Entering the Cascade.

The cascade is a world of knock-on effects and dangerous synergies in which the sum is far greater than the parts.
In our view, the clearest emergency would be if we were approaching a global cascade of tipping points that led to a new, less habitable, ‘hothouse’ climate state. Interactions could happen through ocean and atmospheric circulation or through feedbacks that increase greenhouse-gas levels and global temperature. Alternatively, strong cloud feedbacks could cause a global tipping point.

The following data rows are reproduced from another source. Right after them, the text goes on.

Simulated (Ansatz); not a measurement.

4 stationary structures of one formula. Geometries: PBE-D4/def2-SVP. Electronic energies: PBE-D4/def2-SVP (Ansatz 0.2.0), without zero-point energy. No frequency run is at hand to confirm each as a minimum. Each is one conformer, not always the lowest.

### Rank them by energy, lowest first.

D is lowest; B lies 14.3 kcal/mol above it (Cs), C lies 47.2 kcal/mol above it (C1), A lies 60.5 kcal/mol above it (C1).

...In our view, examples are starting to be observed. For example, Arctic sea-ice loss is amplifying regional warming, and Arctic warming and Greenland melting are driving an influx of fresh water into the North Atlantic. This could have contributed to a 15% slowdown since the mid-twentieth century of the Atlantic Meridional Overturning Circulation (AMOC) , a key part of global heat and salt transport by the ocean. Rapid melting of the Greenland ice sheet and further slowdown of the AMOC could destabilize the West African monsoon, triggering drought in Africa’s Sahel region. A slowdown in the AMOC could also dry the Amazon, disrupt the East Asian monsoon and cause heat to build up in the Southern Ocean, which could accelerate Antarctic ice loss.
What Humanity has Wrought.
Atmospheric CO2 is already at levels last seen around four million years ago, in the Pliocene epoch. It is rapidly heading towards levels last seen some 50 million years ago — in the Eocene — when temperatures were up to 14 °C higher than they were in pre-industrial times.
Do the Math.
We define emergency (E) as the product of risk and urgency. Risk (R) is defined by insurers as probability (p) multiplied by damage (D). Urgency (U) is defined in emergency situations as reaction time to an alert (τ) divided by the intervention time left to avoid a bad outcome (T). Thus:
E = R × U = p × D × τ / T 
The situation is an emergency if both risk and urgency are high. If reaction time is longer than the intervention time left (τ / T > 1), we have lost control.
Fighting for the Consolation Prize, Playing for Time.
We argue that the intervention time left to prevent tipping could already have shrunk towards zero, whereas the reaction time to achieve net zero emissions is 30 years at best. Hence we might already have lost control of whether tipping happens. A saving grace is that the rate at which damage accumulates from tipping — and hence the risk posed — could still be under our control to some extent.
It was at the Paris climate summit in 2015 that the community of nations sought to keep global warming at less than 1.5 degrees Celsius. Schellnhuber explained that meeting that goal would require nothing less than the "induced implosion" of the fossil fuel industries. Governments would have to immediately begin reining them in and then shutting them down. Survival meant bursting the 'carbon bubble.'  Fossil fuels, especially coal and bitumen, would have to be abandoned, left in the ground, as we resorted to lower-carbon fossil energy through the transition to alternative clean energy.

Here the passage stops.